FOR IMMEDIATE
RELEASE February 2, 2009
CONTACT: Ted Venker,
1-800-201-FISH
Short-term gain,
long-term loss
Gulf Council tackles longlines, but fumbles future
of grouper fishery.
The Gulf of Mexico
Fishery Management Council engaged in buffet-style fisheries
management at its latest meeting in Mississippi, picking and
choosing data to plot a dubious course of action for the Gulf
grouper fishery.
Faced with evidence
that longline gear used in the grouper fishery is causing an
unacceptable number of sea turtle deaths, the Council opted to pass
an emergency rule prohibiting the destructive gear in water depths
less than 50 fathoms. However, the Council opted to ignore equally
compelling economic data over the value of grouper as a 100 percent
recreational fishery and skirted questions about the impact of the
new emergency rule on the future of the commercial grouper fishery.

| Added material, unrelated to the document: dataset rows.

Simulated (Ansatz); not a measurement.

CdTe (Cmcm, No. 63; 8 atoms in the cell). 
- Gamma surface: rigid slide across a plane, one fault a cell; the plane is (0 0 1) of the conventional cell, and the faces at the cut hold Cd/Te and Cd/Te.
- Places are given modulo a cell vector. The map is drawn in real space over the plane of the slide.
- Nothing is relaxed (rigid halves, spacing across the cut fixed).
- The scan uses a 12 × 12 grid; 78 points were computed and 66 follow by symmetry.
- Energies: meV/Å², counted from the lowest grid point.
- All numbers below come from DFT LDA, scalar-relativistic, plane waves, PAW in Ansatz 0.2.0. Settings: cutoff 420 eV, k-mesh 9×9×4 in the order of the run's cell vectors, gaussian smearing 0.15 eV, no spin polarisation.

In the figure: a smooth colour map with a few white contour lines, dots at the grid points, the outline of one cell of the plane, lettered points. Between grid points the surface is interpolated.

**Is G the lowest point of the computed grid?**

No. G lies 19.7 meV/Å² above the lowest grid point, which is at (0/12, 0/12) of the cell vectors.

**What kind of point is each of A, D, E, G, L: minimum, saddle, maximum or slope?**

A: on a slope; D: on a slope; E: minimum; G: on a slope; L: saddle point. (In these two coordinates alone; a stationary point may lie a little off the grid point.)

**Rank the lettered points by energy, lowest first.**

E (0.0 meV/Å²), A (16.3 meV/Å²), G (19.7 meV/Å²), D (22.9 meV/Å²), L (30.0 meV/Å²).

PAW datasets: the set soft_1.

Instead, the Council proceeded with an Individual Fishing Quota (IFQ)
program that may well permanently lock a significant portion of the
fishery into the commercial sector.
“This is a classic
case of tunnel vision. The Council was so locked in on implementing
an IFQ program that it couldn’t even acknowledge anything that might
contradict it,” said Dr. Russell Nelson, Gulf fisheries consultant
for Coastal Conservation Association (CCA). “At the very
least the Council should have delayed action on the IFQ program
until this new information was properly evaluated.”
CCA recently
released an economic study by Gentner Consulting Group which revealed
that the maximum economic value of the Gulf grouper fishery to our
nation as a whole would be achieved by allocating 100 percent of the
fishery to the recreational sector. Brad Gentner, author of the
study, ran the recreational economics data collection program for
the National Marine Fisheries Service (NMFS) for eight years before
starting his own company. As a NMFS Economist in the Division of
Economics and Social Analysis, Gentner specialized in survey design,
recreational fisheries demand and welfare analysis, non-market
valuation, and economic impact modeling for recreational fisheries.
“That economic study
raises some very serious questions about the wisdom of proceeding
with a management program that gives a sizeable percentage of the
grouper fishery to a very few commercial fishers, possibly forever,”
said Patrick Murray, CCA vice president. “At the same time, no one
can even predict what the commercial grouper fishery will look like
in a few months as a result of an emergency rule prohibiting their
primary fishing gear in their prime fishing areas. The foundation of
this entire IFQ program is on very shaky ground, yet the Council
chose to forge ahead. It doesn’t make any sense.”
The economic study,
Allocation of the Gulf of Mexico Gag and Red Grouper Fisheries, may
be viewed on the CCA web site,
www.JoinCCA.org/Grouper_Economics_2009.pdf.